I agree with Turtle, but I think there are better opportunities out there....
There are better opportunities out there, for sure. But as a noob, getting a flat 38 cents per mile softens the learning curve a bit. Getting paid a percentage of the load, generally speaking, will pay you more in the long run. But at 38 cents a mile, if the load pays $1.20 to the truck, you're getting screwed on that load. If the load pays 80 cents to the truck, you come out way ahead. It evens out in the long run.
For Cost Per Mile purposes, I figure my own pay at 32 cents a mile. It's a little different because I own the truck, but in the end the Rule of Thirds still applies. But using 32 cents and including that in my overall CPM, I can quickly get a minimum rate per mile that I can run without losing money, For example, if my CPM is 45 cents and my pay is 32 cents, that's 77 cents per mile minimum. Anything less than 77 and it comes right out of my 32 cents. Anything more than 77 cents and it adds directly to my 32 cents. A dollar a mile is $1.00 - 45 = 65 cents per mile directly to me.

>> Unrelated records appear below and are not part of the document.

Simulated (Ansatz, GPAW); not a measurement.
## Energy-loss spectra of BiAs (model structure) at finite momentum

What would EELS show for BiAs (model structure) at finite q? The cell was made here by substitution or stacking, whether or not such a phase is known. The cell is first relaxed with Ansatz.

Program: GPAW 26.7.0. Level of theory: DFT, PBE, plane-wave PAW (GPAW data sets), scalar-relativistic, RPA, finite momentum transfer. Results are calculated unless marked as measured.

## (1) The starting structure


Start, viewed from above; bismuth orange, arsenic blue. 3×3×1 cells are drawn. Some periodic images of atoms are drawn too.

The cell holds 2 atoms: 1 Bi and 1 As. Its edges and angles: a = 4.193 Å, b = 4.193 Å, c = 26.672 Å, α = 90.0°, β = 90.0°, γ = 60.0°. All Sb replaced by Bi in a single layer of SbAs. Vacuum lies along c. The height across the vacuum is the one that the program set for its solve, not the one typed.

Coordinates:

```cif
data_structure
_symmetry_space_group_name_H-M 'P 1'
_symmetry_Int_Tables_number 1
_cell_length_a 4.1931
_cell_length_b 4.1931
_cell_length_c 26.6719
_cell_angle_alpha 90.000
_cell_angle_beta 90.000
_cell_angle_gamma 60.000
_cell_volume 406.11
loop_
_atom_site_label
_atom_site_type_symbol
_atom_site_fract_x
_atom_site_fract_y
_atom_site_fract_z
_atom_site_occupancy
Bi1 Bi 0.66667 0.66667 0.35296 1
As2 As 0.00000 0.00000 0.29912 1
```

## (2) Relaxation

If you're on a 60/40 split, getting the 40, the same kind of thing still works. 38 cents, at 40 percent, means a minimum load pay of 95 cents to the truck. If the load pays 90 cents, you'll get 36 cents, and if the load pays $1.00 you'll get 40 cents. If you run for a carrier (or a bunch of brokers
) that routinely book loads of 95 cents or less, stick with the flat rate of 38 cents and you'll come out ahead. If it's a $1 or more, getting a percentage is better.
It's also not hard to see that owning your own van is vastly superior to splitting revenue with the fleet owner.